Here are a few tips that you may or may not be doing already! Some of these they taught us while I was in optometry school.

1. Break down & focus your studying. Don't spend a full 8 hours on physics in one day. Your brain will hate you & you will start confusing concepts (if you're anything like me). Say you are studying 5 hours a day. Spend an hour on physics, an hour on bio, an hour on gen chem, & an hour on OChem. Before you go to bed, take that last hour to briefly review what you have studied that day for each subject. If there's anything that you studied during the day that stills seems uncertain, review that concept again. Repetition is KEY when you are learning anything, & I cannot stress this enough.

2. Take frequent study breaks! In optometry school, they told us in our 1st year to take a 10 minute break for every 50 minutes of studying because there apparently were studies that showed students will retain & recall information more effectively following this method vs studying for 2-3 hours straight without a break. Say you study Ochem for 50 minutes. Wherever you are at that time, stop & take a 10 minute break. When you come back from that break, take 5 minutes to reflect on what you learned. Can you recall what happens if you combine this molecule with that molecule? No? Go review it briefly before moving on to your next subject. Again, repetition repetition. The more you process the same information in your head, the more it will stick with you & become 2nd nature.

3. Compact the information. Make formula & cheat sheets! For physics, I created a formula sheet/s with all the formulas that I encountered from studying. About a week before I took the OAT, I would look at that formula sheet every night, go through each formula, & ask myself, "Do you know where, when, & how to use this formula?" If not, I would open the Kaplan book & go back to that concept or practice problem.
Chad's Videos also had an amazing OChem "cheat sheet" that basically was the only reason I did well enough in OChem. Know those basic reactions.
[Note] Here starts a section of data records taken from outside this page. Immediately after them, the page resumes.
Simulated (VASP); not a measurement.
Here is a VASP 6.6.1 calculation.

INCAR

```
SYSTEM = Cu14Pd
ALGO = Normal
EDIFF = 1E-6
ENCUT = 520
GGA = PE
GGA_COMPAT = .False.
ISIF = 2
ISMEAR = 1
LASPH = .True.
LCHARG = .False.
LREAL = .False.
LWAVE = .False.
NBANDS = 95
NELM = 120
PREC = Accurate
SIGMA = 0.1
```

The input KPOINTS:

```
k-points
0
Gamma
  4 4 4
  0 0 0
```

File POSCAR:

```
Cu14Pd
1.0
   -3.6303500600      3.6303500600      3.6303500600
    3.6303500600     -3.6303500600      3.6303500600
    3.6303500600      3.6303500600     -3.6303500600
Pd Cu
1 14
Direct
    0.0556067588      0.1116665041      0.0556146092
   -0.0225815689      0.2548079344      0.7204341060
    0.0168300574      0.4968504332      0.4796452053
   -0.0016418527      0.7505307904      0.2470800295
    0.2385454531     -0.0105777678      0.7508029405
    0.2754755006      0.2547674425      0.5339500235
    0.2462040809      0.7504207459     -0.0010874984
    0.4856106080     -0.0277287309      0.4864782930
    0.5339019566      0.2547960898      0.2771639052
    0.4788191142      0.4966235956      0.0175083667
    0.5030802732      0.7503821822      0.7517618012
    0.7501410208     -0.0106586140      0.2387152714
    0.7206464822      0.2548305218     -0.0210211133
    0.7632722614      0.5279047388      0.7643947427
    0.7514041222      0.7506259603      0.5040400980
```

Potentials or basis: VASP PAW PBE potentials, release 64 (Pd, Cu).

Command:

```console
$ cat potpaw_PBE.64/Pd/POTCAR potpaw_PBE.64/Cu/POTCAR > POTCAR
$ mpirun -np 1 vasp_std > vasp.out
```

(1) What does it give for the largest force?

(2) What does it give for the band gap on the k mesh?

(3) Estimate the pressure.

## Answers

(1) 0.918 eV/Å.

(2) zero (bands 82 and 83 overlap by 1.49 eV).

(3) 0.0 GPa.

4. Set aside days for practice questions only. On Fridays, I would work & review practice questions only. Studying the info is key, but learning how to apply it correctly is just as important. Understand why you got the question wrong, & actively correct your mistake & rework the problem before moving on. Resist the temptation to go back & study large sections on these practice days.

5. Build your testing stamina. About one week before the OAT, I stopped reading the textbooks. At this point, it's all about practice practice practice. Take a practice test every day & spend time reviewing the questions you got wrong. Revisit the textbooks only if you need to brush up on specific details. Also, take the day before off to destress! You worked hard & there is nothing that you can do in one day that will drastically alter your score. Remember, learn to be okay with the feeling that you're not going to know everything. Be confident in yourself & the work that you've put in & that you know enough to pass at this point.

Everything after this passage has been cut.